Despite protests from the community and concern from the City Council, Wells Fargo Bank is now finalizing its sale of more than 1,800 housing units in East Palo Alto to a single buyer with a nationwide portfolio.
The firm Equity Residential announced Friday that it is preparing to take ownership of the Woodland Park housing portfolio that was previously owned by the Palo Alto-based company Page Mill Properties. Wells Fargo acquired the properties a year ago through foreclosure after Page Mill defaulted on a $50 million loan from the bank.
Wells Fargo's recent decision to sell the properties to Equity Residential has attracted heated opposition from the council and from the city's affordable-housing advocates, many of whom fear that Equity will redevelop the neighborhood, which includes more than half of the city's affordable-housing stock.
In September, the council sent a letter to Wells Fargo urging the bank not to sell the properties to a single buyer. At a Sept. 20 council meeting, council members and housing advocates voiced concern that the new buyer would follow the example of Page Mill, which raised rents and filed about a dozen lawsuits against the city, challenging its rent-control program.

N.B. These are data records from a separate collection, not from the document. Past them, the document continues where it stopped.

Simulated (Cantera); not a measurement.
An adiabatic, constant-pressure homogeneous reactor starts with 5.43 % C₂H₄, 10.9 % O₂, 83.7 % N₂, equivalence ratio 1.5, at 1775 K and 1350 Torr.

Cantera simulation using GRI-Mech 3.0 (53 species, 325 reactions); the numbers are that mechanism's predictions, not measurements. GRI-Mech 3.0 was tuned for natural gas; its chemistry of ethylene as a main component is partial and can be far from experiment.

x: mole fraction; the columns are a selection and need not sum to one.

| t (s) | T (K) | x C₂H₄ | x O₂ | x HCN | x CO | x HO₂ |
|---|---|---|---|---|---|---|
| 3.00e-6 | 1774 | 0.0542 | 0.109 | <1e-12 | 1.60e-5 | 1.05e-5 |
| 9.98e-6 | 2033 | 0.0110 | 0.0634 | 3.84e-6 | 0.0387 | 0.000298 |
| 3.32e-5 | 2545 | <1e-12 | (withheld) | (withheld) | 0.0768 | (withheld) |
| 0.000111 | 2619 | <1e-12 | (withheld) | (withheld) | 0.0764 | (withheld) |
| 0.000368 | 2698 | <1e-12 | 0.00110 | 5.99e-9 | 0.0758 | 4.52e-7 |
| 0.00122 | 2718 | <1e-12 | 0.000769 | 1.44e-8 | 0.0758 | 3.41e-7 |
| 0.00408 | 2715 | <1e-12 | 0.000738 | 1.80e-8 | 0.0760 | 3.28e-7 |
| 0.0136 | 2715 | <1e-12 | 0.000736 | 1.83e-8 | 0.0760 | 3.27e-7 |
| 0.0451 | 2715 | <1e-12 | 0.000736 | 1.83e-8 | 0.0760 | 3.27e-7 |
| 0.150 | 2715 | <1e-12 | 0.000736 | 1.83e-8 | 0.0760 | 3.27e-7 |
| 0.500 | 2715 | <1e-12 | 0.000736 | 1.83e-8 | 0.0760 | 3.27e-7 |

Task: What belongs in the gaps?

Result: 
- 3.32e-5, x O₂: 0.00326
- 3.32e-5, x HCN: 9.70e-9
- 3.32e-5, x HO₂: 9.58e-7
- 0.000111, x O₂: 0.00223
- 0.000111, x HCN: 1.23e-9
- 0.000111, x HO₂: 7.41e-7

Equity announced Friday that it is set to take ownership of the apartments before the end of the year. In a statement, the company said it would remain committed to preserving affordable housing in East Palo Alto. John Hyjer, the company's vice president of investments for Northern California, said the company is "excited to welcome residents of Woodland Park to the Equity Residential community of properties."
The company owns or has an investment in 417 properties, totaling 119,011 apartment units.
"Woodland Park is indeed a special property, as it represents the largest block of affordable housing in East Palo Alto," Hyjer said in a statement. "Recognizing that, we will continue to serve the needs of Woodland Park's residents in this capacity."
The company, according to the statement, plans to operate the apartment community "with a commitment to maintaining its status as affordable, workforce housing in a region with a lack of available alternatives in this category of housing."
Hyjer said in an interview Thursday that Equity will fully comply with the city's rent-control laws and will not seek to convert the rent-controlled units to market rate.
"We are not going to challenge any statute on rent-control affordability," Hyjer told the Weekly. "Anything that's currently affordable housing will continue to stay that way."
Hyjer said the company has ample experience when it comes to rent control. Equity is the largest landlord in Berkeley, where 20 percent of its portfolio is affordable housing. He said the company wanted to purchase the Woodland Park properties because of their lucrative location in the middle of the Peninsula.
"We saw this as an opportunity to purchase very well-located assets in a prime location," Hyjer said.
With the purchase of the Woodland Park portfolio, the company will now become the largest landlord in East Palo Alto. Hyjer said the company plans to invest $15 million over the next three years to renovating the properties, which were built between 1912 and 1969. Though both Page Mill and Wells Fargo had invested millions in improvements, many units remain dilapidated.
"We're looking to working from inside out as we get to these units to upgrade them and make them more livable," Hyjer said.
The Chicago-based Equity Residential is the nation's largest real-estate investment trust. It is chaired by real estate mogul Sam Zell, whose holdings also include the Tribune Company. Tenant advocates had opposed the sale out of fear that the new buyer would raise rents, forcing the displacement of many families in the Woodland Park neighborhood.
East Palo Alto Mayor Carlos Romero had met with Equity officials Wednesday to discuss the change in ownership and said he was assured that the company has no plans to break up the portfolio or redevelop the properties any time soon. He also said the company expressed a commitment to preserving rent control in the Woodland Park neighborhood. Romero was one of several council members who had urged Wells Fargo not to sell all 1,812 units to a single buyer.
Romero, who attended a protest against the sale in September, said Equity officials told him that the company would comply with the city's rent-control laws.
"For the foreseeable future, they said they'll run this as a rent-control portfolio and they said they have no interest or desire to work against the rent-control ordinance," Romero said. "At this point, I have to take them for their word."
Posted by Good Neighbor
a resident of East Palo Alto
on Nov 11, 2011 at 10:56 pm
So what do you call people who, lacking any facts, who can't focus when you are told the facts, but who nonetheless appoint themselves to apportion blame and call anyone a "whiner" when they dare to present real facts, legal considerations and history.
Ranters? Misanthropes? Hard to say which, but we have some of those here, that's for sure. Could you actually focus on the issue at hand rather than shift the topic around. Seriously, this issue has nothing to do with your fantasies about people living off "entitlements." I find it so sad that so many people are blinded by their prejudice and ignorance that they can't speak factually about East Palo Alto or rent control or the realities of development in the Bay Area.
And by this I mean you Jane. You need to get the basic facts right. The Just Cause for Eviction part of the EPA ordinance does not allow one to destroy property. You are just wrong, and it would be salutary if you stopped spreading garbage arguments. If one destroys property in EPA, one will be evicted, guaranteed. That's not what the Just Cause rule doesvandalism is a just cause.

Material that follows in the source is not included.